Sequels & 3D: My Personal Journey With Horror (Swimming Upstream PART 7)

*Editor’s Note: B Harrison Smith is well known to horror fans as the writer/director of The Fields, Death House, and Camp Dread. He also directed The Special, released in 2020.

Related Article: Swimming Upstream: Filmmaker Harrison’s Smith Horror Journey (PART 1)

Related Article: Kid’s Horror Pushes Upstream: How ABBOTT AND COSTELLO & MAD MONSTER PARTY Made An Impact (PART 2)

Related Article: Horror’s Summer of ‘79; “Swimming Upstream: A Personal Horror Journey” (PART 3)

Related Article: Late Night in the Reagan Era: Swimming Upstream on A Personal Horror Journey (PART 4)

Related Article: Horror in Print: My Personal Journey With Horror (Swimming Upstream PART 5)

Related Article: Old Men and Slashers: My Personal Journey With Horror (Swimming Upstream PART 6)

This is my penultimate piece for this series on how the horror genre affected me personally, from a boy through my present career. The genre is often under attack, mostly from people that never saw a horror movie from beginning to end their entire lives.

I don’t love all aspects of the genre or its subcategories, but I can say that of all the film and literature genres, nothing has influenced me more than horror as this series will testify.

The slasher film craze was in full swing by 1982 with so many titles, I couldn’t name them all sitting here in the early morning writing this. The “brand name” titles were that led the way were Friday the 13th and Halloween.

Before I get into the “Terrible Threes,” there is one more “Two” to discuss.

When I heard Universal was planning Psycho II, the “uh oh” factor was the first reaction. A sequel to the classic 1960 “original slasher” was just a bad idea. I knew this at 15 years old as sequels were proliferating as if Hollywood finally understood what it was missing and opening franchises faster than McDonald’s.

Time ran an advanced piece that gave some insight as to what the sequel would be. In essence it said, Norman comes home from being locked up for 22 years and finds the Bates Motel filled with unscrupulous, sexed-up teenagers, and “Mother doesn’t like that.”

Oh…so it’s Friday the 13th at The Bates Motel. That was what I got out of the article and that final line. Horny teens would come to sex, drugs and rock and roll at the motel and Mother would visit them for her special room service. Maybe even a shower scene or two.

Then I read where Jamie Lee Curtis, the newly anointed “Scream Queen” (this was before the over-used trope “Final Girl” would become part of the horror lexicon) was discussed as starring opposite Norman. Her pedigree was at the forefront of this film. While she was a “nobody” in the original Halloween, in Psycho II it was imperative she was known as shower victim Janet Leigh’s daughter and Tony Curtis was her father as he would be producing the sequel under the name Bernard Schwartz.

The catch was getting Anthony Perkins to return. He was hesitant, putting in as many films as he could between the original film and its sequel. I remember being a little confused and then delighted to see him in Disney’s The Black Hole and I had yet to discover his cult gem, Pretty Poison. Perkins played coy until he heard that Universal was so serious in making Psycho II that they would recast the part, with Christopher Walken rumored to take over the manager’s job at The Bates Motel.

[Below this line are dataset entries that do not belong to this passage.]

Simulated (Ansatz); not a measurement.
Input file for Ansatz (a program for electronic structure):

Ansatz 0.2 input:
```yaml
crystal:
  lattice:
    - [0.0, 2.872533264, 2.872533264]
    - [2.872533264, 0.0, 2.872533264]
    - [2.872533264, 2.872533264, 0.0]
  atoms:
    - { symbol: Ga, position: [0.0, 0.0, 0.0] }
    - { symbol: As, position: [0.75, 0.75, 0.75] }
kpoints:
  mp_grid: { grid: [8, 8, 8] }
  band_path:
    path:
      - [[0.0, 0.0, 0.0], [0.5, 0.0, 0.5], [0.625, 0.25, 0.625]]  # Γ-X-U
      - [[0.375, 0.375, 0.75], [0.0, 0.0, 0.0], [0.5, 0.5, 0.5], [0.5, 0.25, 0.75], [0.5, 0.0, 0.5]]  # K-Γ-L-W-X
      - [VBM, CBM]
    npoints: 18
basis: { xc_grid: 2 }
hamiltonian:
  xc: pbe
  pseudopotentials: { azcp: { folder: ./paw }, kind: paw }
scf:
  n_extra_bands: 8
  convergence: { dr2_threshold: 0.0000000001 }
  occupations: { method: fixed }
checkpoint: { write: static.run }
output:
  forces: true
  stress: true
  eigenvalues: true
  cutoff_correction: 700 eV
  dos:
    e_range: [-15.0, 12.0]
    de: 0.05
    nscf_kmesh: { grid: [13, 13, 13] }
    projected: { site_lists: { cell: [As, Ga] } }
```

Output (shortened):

Perkins returned. Robert Bloch penned a new novel and in reading it thought, “If this is the actual plot, this movie will suck.” Bloch’s novel focused on Norman escaping the asylum and heading to Hollywood where a film was being made on his murders at the motel. It had a silly ending and overall tried to do a twist on the material, so I guess it got some points but overall, it was a rip off in my opinion. It left me with zero expectations for the movie.

We biked to the mall that summer, 1983. Return of the Jedi was out that year and was disappointing after seeing Empire. I told the several kids, including my younger brother, that I had no hope for Psycho II and they should expect it to suck. Why were we biking the five miles to the mall then? It was horror. Enough said.

We bought our tickets, got our pancreas-killing garbage at the concession stand and went into their biggest theater. The film was just released that week. I sat down and “suck suspicions” were confirmed when it opened with, of course, the shower scene.

Why the shower scene? Was it necessary? Starting the film with it just reminded us of how much better the first film was. We were in for a screw job over the next two hours.

Then something happened after the black and white, out of context scene.

The screen went black, the opening titles came up with a striking blast of Jerry Goldsmith score, surprising me and jolting me in my seat. Then the ominous tone took a maudlin, almost sympathetic turn, and from there on out, I fell in love with Psycho II. I left the first showing, called my mom from a payphone to say I was catching the second, bought a ticket and went back in for another screening.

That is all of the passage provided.